Investing.com — The Dow snapped a four-day losing streak Tuesday, as rising energy stocks helped the broader market overcome an ongoing march higher in Treasury yields following the Bank of Japan’s unexpected hawkish pivot.
The Dow Jones Industrial Average gained 0.3%, or 92 points, the Nasdaq Composite was up 0.01%, and the S&P 500 rose 0.1%.
The Bank of Japan rattled investors overnight after announcing that it would allow 10-year Japanese government yields to rise as much as 50 basis points, or 0.5%. That was up from the previous 25 basis point cap, and signals the BoJ’s “first step toward tighter monetary policy by widening the target range for bond yield,” Commerzbank said in a note.
The surge in Japanese government bond yields pushed up yields on global bonds including Treasuries, keeping gains in rate-sensitive sectors like tech in check.
Rising energy stocks, however, helped steady the broader market higher as oil prices added to gains from a day earlier supported by a weaker dollar.
Halliburton Company (NYSE:HAL), Schlumberger NV (NYSE:SLB) and ConocoPhillips (NYSE:COP) were among the biggest sector gainers.
On the earnings front, meanwhile, General Mills (NYSE:GIS) lifted its guidance and delivered better-than-expected second-quarter results. Its stock, however, slipped more than 5%.
Consumer stocks were the biggest drag on the broader market with Tesla (NASDAQ:TSLA) leading to the downside after Evercore ISI cut its price target on EV maker to $200 from $300 on concerns of further downside as the stock failed to hold above a key level of support.
Retailers including VF Corporation (NYSE:VFC) and Ralph Lauren (NYSE:RL) were also under pressure as investors looked ahead to quarterly results from sportswear giant Nike (NYSE:NKE) – due after the closing bell – that could offer further clues on the strength of the consumer.

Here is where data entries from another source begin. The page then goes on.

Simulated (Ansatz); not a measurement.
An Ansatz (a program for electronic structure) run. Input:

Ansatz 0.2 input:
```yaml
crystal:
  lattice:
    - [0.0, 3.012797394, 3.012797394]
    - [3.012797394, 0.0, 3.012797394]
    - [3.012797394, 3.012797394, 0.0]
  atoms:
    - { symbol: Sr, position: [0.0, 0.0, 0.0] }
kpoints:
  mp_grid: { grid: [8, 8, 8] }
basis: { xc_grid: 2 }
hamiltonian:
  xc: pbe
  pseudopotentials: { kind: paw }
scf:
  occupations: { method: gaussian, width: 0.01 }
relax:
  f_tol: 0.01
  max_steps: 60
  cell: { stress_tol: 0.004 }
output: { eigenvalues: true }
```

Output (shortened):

Nike reported fiscal second-quarter results that topped estimates on both the top and bottom lines, sending its shares more than 6% higher in afterhours in trading.
In economic news, fresh housing data continued to show the pain from red-hot mortgage rates following the fast pace of Federal Reserve rate hikes this year.
Housing starts topped forecasts in November, but permits, a gauge of activity for future projects, fell to an 18-month low, fueling worries about further downside activity.
“With the November drop, permits are now below the level of starts, which is very rare and points to further downside for construction activity,” Jefferies said in a note.